These are first attempts at Spark. I try to solve a question on StackOverflow that attracts a lot of interest. It was viewed 28,494 times in 3 years, until summer 2019, and I stumbled over it, too: https://stackoverflow.com/questions/39355149/how-to-read-json-with-schema-in-spark-dataframes-spark-sql
My goal is to explicitly define a schema for this json structure that, well, actually works. I find it's remarkably hard.
Download Spark from https://spark.apache.org/downloads.html
You'll need Java, and if you plan to use Python, python. Alternatively, use scala - the way we use it here it's not scary. I'll use scala below.
Start a scala shell, cd to your Spark Home (for me, cd $HOME/spark-2.4.3-bin-hadoop2.7
) and run: bin/spark-shell
.
First, have a look at the inferred schema:
var file = "/your_path_to/stackoverflow.json"

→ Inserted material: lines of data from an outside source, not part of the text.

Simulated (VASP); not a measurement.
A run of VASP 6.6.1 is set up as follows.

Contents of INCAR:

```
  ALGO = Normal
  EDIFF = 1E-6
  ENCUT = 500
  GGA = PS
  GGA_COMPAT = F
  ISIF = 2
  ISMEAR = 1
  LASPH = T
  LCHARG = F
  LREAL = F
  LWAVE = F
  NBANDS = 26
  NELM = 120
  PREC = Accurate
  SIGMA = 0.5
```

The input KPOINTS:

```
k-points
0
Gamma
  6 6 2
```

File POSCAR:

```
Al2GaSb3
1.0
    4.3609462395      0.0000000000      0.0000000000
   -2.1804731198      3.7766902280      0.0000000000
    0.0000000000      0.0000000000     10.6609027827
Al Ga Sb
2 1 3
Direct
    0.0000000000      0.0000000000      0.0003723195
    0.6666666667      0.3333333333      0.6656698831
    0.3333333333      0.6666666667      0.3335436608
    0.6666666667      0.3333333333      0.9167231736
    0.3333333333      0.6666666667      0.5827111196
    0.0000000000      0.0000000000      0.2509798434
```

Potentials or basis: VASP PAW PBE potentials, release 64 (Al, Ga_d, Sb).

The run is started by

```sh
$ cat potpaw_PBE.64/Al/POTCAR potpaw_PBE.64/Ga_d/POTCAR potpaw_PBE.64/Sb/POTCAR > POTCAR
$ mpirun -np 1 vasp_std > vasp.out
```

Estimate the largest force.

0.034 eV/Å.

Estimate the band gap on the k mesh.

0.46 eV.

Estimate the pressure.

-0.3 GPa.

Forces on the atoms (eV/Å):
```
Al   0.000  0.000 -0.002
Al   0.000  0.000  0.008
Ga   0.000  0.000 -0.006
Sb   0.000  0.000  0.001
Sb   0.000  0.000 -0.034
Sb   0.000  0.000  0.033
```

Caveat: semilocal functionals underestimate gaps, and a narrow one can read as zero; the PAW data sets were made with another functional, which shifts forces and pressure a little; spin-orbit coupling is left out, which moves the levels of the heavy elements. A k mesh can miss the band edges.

var df_inferred = spark.read.format("json").option("inferSchema", "true").load(file)
df_inferred.show(3)
df_inferred.printSchema()
Now, let's define the schema explicity. It's quite complicated with all those objects and arrays. And it fails. Run the code in define_json_schema.txt, and then use it for your data frame:
scala> var df_explicit = spark.read.format("json").option("inferSchema", "false").schema(accountSchema).load(file)
df_explicit: org.apache.spark.sql.DataFrame = [accountid: string, accountdetails: struct<category: struct<currentinfo: struct<value: int>, subcategory: array<string> ... 1 more field>, total: double> ... 1 more field]
scala> df_explicit.show(3)
+---------+--------------+--------+
|accountid|accountdetails|billdate|
+---------+--------------+--------+
| null| null| null|
| null| null| null|
| null| null| null|
+---------+--------------+--------+
scala>
Not good.
Compare the output of accountSchema.printTreeString()
to the inferred schema.